Analysts Hike Seagate Stock Price Targets to $800 After 16% Surge

Seagate Technology's fiscal Q3 earnings beat and strong forward guidance led to a 16% after-hours surge, prompting analysts to significantly raise their Seagate stock price target projections for 2027.
By John Zadeh -
Seagate 44TB hard drive reflecting a $800 projection, illustrating the surging Seagate stock price target and $3.11B revenue

Key Takeaways

  • Seagate Technology's fiscal third-quarter results significantly exceeded Wall Street estimates for both revenue and earnings per share.
  • Leading investment banks, including Morgan Stanley and Loop Capital, issued aggressive upgrades and raised Seagate stock price target projections, with some seeing valuations over $1,000.
  • The company's Mozaic 4+ HAMR technology, providing up to 44TB per drive, is crucial for addressing the massive data storage needs of AI applications in cloud data centers.
  • A combination of high AI demand and constrained supply in the storage sector is enabling manufacturers like Seagate to achieve significant pricing power and margin expansion.
  • The strong performance of Seagate has validated broader data center infrastructure spending, causing sympathy rallies in related technology stocks like Western Digital and Micron.

Seagate Technology capped an extraordinary annual stock gain with a massive 16% after-hours surge on 28 April 2026, following its fiscal third-quarter earnings release. The dramatic upward movement was triggered by a substantial earnings beat and exceptional forward guidance that forced Wall Street to rapidly revise its financial models.

Following the results, sweeping upgrades on 29 April saw analysts significantly raise their Seagate stock price target projections. This rapid recalibration reflects a sudden shift in institutional understanding of artificial intelligence infrastructure spending. The underlying data centre demand is translating directly into hardware profits much faster than previously anticipated.

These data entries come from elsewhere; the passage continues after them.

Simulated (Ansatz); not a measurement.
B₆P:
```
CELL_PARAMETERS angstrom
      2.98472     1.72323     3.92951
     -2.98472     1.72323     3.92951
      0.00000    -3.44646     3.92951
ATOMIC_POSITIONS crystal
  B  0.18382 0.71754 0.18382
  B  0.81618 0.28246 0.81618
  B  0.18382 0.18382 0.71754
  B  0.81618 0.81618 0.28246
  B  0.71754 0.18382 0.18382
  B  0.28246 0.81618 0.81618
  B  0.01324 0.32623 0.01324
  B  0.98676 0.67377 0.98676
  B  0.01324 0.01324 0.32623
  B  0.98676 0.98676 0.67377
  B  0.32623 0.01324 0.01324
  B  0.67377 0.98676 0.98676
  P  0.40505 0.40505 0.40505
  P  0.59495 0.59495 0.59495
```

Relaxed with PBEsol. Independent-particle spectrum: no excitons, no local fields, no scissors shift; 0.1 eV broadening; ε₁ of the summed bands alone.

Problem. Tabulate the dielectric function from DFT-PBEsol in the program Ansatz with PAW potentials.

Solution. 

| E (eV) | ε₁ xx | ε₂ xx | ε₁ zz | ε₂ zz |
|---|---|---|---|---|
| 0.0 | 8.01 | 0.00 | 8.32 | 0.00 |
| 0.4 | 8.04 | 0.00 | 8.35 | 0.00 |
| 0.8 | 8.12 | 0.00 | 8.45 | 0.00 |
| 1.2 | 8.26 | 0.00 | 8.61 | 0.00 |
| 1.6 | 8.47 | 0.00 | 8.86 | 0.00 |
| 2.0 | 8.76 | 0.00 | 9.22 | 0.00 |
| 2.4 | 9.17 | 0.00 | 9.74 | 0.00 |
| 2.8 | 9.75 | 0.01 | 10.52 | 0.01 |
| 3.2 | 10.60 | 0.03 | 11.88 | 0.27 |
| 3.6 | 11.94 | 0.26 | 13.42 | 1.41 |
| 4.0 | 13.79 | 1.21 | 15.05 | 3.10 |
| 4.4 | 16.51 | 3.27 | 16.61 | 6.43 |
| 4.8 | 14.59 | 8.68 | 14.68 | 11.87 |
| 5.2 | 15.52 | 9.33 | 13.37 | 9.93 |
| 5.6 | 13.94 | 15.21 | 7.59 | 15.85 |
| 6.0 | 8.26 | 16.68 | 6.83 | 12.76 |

What follows is a comprehensive breakdown of the specific financial metrics, the physical storage technology driving the surge, and exactly what this baseline reset means for the broader hardware sector.

Wall Street Recalibrates With Aggressive Valuation Hikes

The flurry of analyst actions that hit trading desks on Wednesday morning was immediate and aggressive. Institutional coverage scrambled to catch up with the company’s forward momentum, resulting in a wave of projection increases across major investment banks. Morgan Stanley established itself as the most aggressive bull in the technology hardware sector.

The underlying mathematics of these new valuations rely heavily on calendar year 2027 profit expectations. Analysts are projecting that current artificial intelligence capital expenditures will result in sustained, multi-year margin expansion for storage providers.

Firm New Price Projection Rating
Loop Capital $800 Buy
Morgan Stanley $767 Overweight
Bank of America $700 Buy
Mizuho $700 Outperform
UBS $515 Neutral

Loop Capital raised its projection to $800, while Morgan Stanley increased its base target to $767. According to market reports, the highest tier of Wall Street optimism belongs to Morgan Stanley’s bull-case scenario, which calculates a $1,131 valuation. This specific ceiling is based on assigning a 22-times multiple to a 2027 earnings estimate of $51.39 per share.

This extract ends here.